7
$\begingroup$

This is a question in Weibel's Homological Algebra.

Suppose that a spectral sequence converging to $H_\ast$ has $E^2_{pq} = 0$ unless $p = 0,1$. Show that there are exact sequences $$0 \rightarrow E^2_{1,n-1} \rightarrow H_n \rightarrow E^2_{0,n} \rightarrow 0.$$

And what I have done: It is easy to see that $E^\infty_{pq} = E^2_{pq}$. It is also not hard to prove that each $H_n$ must have a filtration of the form $$0 = F_{-1}H_n \subseteq F_0H_n \subseteq F_1H_n = H_n.$$

It then follow that $F_0H_n/F_{-1}H_n = F_0H_n = E^2_{0n}$ and $F_1H_n/F_0H_n = H_n/E^2_{0n} = E^2_{1,n-1}$. But these give maps $H_n \rightarrow E^2_{1,n-1}$ and $E^2_{0n} \subseteq H_n$. I don't know how to get the maps in the other direction.

  • 0
    Maybe I'm going completely crazy, but the fact that it converges to $H_*$ should mean that $H_n$ is isomorphic to the direct sum $\oplus_{p+q=n}E_{pq}^\infty$ which as you've pointed out is just $H_n\simeq E^2_{0,n}\oplus E^2_{1, n-1}$. I'm not sure if you get some "natural maps" coming from the spectral sequence, but there is definitely some exact sequence after choice of such an isomorphism just given by inclusion then projection.2012-11-16
  • 0
    Hi Matt! The way Weibel has defined "converging" is to have the isomorphisms $F_kH_n/F_{k-1}H_n = E_{k, n-k}$. So $H_n/E^2_{0n} = E^2_{1,n-1}$ as I wrote above, but I don't see why this splits into $H_n = E^2_{0n}\oplus E^2_{1,n-1}$.2012-11-17
  • 1
    You're right. I guess it doesn't have to split. Could this be a typo in the book? I guess for a cohomological spectral sequence the natural edge maps go the other way which might be a reason for the typo. All the places immediately before and after this problem say what you are saying. So unless for some reason it really does split in this case I'm confused with you.2012-11-17
  • 0
    @Matt No. Convergence means, among other things, that $\text{Gr}(H) = E^\infty$.2018-01-07

1 Answers 1

1

This is a typo in Weibel. The correct claim should be that $0 \to E_{0, n}^2 \to H_n \to E_{1, n - 1}^2 \to 0$ is exact.

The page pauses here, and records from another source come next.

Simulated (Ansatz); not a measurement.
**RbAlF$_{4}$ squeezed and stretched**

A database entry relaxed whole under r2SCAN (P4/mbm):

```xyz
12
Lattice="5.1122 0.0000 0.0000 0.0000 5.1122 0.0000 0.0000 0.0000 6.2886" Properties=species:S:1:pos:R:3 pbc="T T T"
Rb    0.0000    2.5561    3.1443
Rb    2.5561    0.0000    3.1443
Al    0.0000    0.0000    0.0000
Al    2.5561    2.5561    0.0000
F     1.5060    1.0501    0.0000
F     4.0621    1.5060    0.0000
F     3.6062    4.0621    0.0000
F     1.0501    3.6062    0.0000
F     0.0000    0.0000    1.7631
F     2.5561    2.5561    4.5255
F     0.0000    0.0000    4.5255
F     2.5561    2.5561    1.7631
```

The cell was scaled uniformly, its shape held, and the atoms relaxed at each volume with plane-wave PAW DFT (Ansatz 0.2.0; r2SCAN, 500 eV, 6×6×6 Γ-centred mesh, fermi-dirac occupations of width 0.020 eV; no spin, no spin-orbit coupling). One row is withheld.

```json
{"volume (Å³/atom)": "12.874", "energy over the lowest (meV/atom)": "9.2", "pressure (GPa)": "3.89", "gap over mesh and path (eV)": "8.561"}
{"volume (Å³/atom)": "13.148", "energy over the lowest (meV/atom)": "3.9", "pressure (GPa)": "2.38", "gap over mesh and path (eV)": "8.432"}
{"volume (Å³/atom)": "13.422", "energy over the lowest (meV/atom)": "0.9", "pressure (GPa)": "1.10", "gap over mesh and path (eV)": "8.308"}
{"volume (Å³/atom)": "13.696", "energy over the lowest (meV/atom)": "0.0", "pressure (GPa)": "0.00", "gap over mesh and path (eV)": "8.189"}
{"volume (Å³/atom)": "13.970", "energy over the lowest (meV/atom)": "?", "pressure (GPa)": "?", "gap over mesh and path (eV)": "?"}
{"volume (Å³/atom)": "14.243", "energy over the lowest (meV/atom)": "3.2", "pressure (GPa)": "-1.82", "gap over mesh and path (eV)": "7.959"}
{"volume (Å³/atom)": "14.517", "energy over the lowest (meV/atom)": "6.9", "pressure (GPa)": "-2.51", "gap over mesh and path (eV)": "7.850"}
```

You pretty much had it though. The convergence $E_{p, q}^n \Rightarrow H_{p + q}$ guarantees a filtration of $H_n$ for each $n$, $$ 0 = F_{-1} H_n \subseteq F_0 H_n \subseteq \cdots \subseteq F_{n - 1}H_n \subseteq F_n H_n = H_n $$ such that $E_{p, q}^\infty \cong F_p H_{p + q} / F_{p - 1} H_{p + q}$. The condition $E_{p, q}^2 = 0$ for $p \neq 0, 1$ tells us that $$ 0 = F_{-1} H_n \subseteq F_0 H_n \subseteq F_1 H_n = \cdots = F_n H_n = H_n, $$ since it would mean that $0 = E_{p, q}^2 = E_{p, q}^\infty$, for $p \neq 0, 1$, and in particular $E_{2, n - 2}^\infty \cong F_2 H_n / F_1 H_n = 0$, and inductively we get $F_1 H_n = \cdots = F_n H_n = H_n$.

Observe that $E_{0, n}^2 = E_{0, n}^\infty \cong F_0 H_n / F_{-1} H_n = F_0 H_n$ since $F_{-1} H_n = 0$.

Now since $E_{1, n - 1}^2 = E_{1, n - 1}^\infty \cong F_1 H_n / F_0 H_n$ there is a short exact sequence $$ 0 \to F_0 H_n \to F_1 H_n \to E_{1, n - 1}^\infty \to 0, $$ which after plugging in the isomorphisms we've established, corresponds to, $$ 0 \to E_{0, n}^2 \to H_n \to E_{1, n - 1}^2 \to 0, $$ as desired.